The data from a report recently published by VISA reveal a profound shift in trend in e-commerce: almost 40% of consumers have made purchases they would not have considered without the intervention of an AI.
But the sector faces a new revolution driven by AI agents.
These systems not only recommend products to us, but we are facing tools capable of deciding, comparing, and executing transactions on behalf of people and companies.
That leap changes the market logic. From the traditional B2C or B2B model, we move to a B2AI scenario, in which Artificial Intelligence ceases to be a mere intermediary and begins to behave as a true economic actor.

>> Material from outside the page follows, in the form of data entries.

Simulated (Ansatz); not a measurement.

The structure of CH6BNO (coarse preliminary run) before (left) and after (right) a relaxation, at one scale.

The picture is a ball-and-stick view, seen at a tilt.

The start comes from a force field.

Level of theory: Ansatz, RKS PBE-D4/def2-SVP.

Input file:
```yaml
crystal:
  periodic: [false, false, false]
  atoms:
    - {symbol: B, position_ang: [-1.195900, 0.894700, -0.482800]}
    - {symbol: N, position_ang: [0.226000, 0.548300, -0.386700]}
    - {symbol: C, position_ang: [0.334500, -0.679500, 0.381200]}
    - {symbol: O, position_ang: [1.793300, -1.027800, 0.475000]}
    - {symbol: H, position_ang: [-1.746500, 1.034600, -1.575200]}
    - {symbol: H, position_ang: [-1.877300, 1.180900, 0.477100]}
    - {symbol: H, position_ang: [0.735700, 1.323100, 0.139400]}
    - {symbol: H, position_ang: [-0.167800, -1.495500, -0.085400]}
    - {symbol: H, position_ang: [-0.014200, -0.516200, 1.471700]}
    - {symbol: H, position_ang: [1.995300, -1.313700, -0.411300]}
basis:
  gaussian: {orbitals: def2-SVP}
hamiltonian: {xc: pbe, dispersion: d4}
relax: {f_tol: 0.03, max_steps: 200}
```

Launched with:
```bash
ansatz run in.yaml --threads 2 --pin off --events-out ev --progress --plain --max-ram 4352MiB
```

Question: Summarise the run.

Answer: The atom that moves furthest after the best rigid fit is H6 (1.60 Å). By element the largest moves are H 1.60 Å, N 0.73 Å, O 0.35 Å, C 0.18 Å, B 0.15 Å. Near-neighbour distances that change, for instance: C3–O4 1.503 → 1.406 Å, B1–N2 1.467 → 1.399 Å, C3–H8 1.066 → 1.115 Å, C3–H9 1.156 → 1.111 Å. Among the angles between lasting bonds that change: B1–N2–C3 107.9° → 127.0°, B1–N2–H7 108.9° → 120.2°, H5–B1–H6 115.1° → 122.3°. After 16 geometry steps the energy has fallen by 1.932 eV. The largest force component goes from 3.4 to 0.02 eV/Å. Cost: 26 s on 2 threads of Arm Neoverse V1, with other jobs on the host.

The implications of this change are profound: it will no longer be enough to design algorithms that persuade consumers; those same algorithms will also have to learn to interact with their new clients: other algorithms.
In that context, the logic of marketing also evolves. Companies will no longer design messages for people, but also for systems that compare, value, and decide. That forces thinking about products, prices, and services from a double perspective: that of the human consumer and that of the digital agent acting on their behalf.
The impact of this new paradigm is not only technological, but affects other aspects, mainly economic and legal.
In fact, this debate about the autonomy of AI and the legal validity of automated decision-making by algorithms has already been repeatedly addressed in the field of competition law and data protection. Now it becomes the center of the debate about the future of e-commerce.
That is to say, if a growing part of purchasing decisions is going to be delegated to automated systems, the focus will no longer be only on user experience, but on the very architecture of the decision. Or, put in other words, not only is the channel transformed, but the process by which the purchasing will of people and their new digital interlocutors is formed.
It is here when the new dichotomy arises: companies must choose between efficiency or autonomy. Because consumers seem willing for AI to compare prices or apply discounts; but they hesitate —and rightly so— when it comes to
of ceding total control of spending; especially at this time, in which online fraud is one of the main threats for internet users.
In this sense, once we delve into this new negotiation environment between algorithms, the trust that sustains commerce in general (and e-commerce in particular) ceases to be a reputational attribute to become infrastructure.
At this point, new questions arise: Who guarantees that an agent acts in the best interest of its user? How to exercise the right of withdrawal? How are these decisions audited? What happens when two artificial intelligences reach agreements that no person would have accepted? What new cybercrimes will develop in light of this new scenario?
"The history of digitalization is full of examples in which the speed of adoption has surpassed regulatory reflection"
Furthermore, as is usual in this type of digital transformation phenomena, an evident generational change is observed. Younger consumers not only accept this delegation to AI agents, but integrate it naturally into their behavior. For them, AI is not an external tool, but an extension of their decision-making capacity, which allows anticipating a future in which cultural resistance to this agentic AI model will be increasingly less.
However, we know that the fact that technology allows something to be done does not imply that it should be implemented without reservations or guarantees. The history of digitalization is full of examples in which the speed of adoption has outpaced regulatory reflection.
Given this new horizon of markets mediated by machines, the role of institutions —especially financial ones— and of consumer protection authorities, will be decisive to achieve the necessary trust that allows the development of this technology for the future.
If trade has always been an expression of human will, then, under what conditions will AI agents participate and what will be their new role in the market?
In view of the above, we can conclude that, if artificial intelligence stops assisting consumers to become one of them, AI agents will not be limited to accelerating innovation, but rather they must be designed to coexist with rules that protect the consumer and their decision-making autonomy, maintain competition, and preserve trust in the market.
ABOUT THE AUTHOR:
Francisco Pérez Bes is deputy of the Spanish Data Protection Agency. In addition, he was a partner in the Digital Law area of Ecix Group and is former Secretary General of the National Cybersecurity Institute (INCIBE)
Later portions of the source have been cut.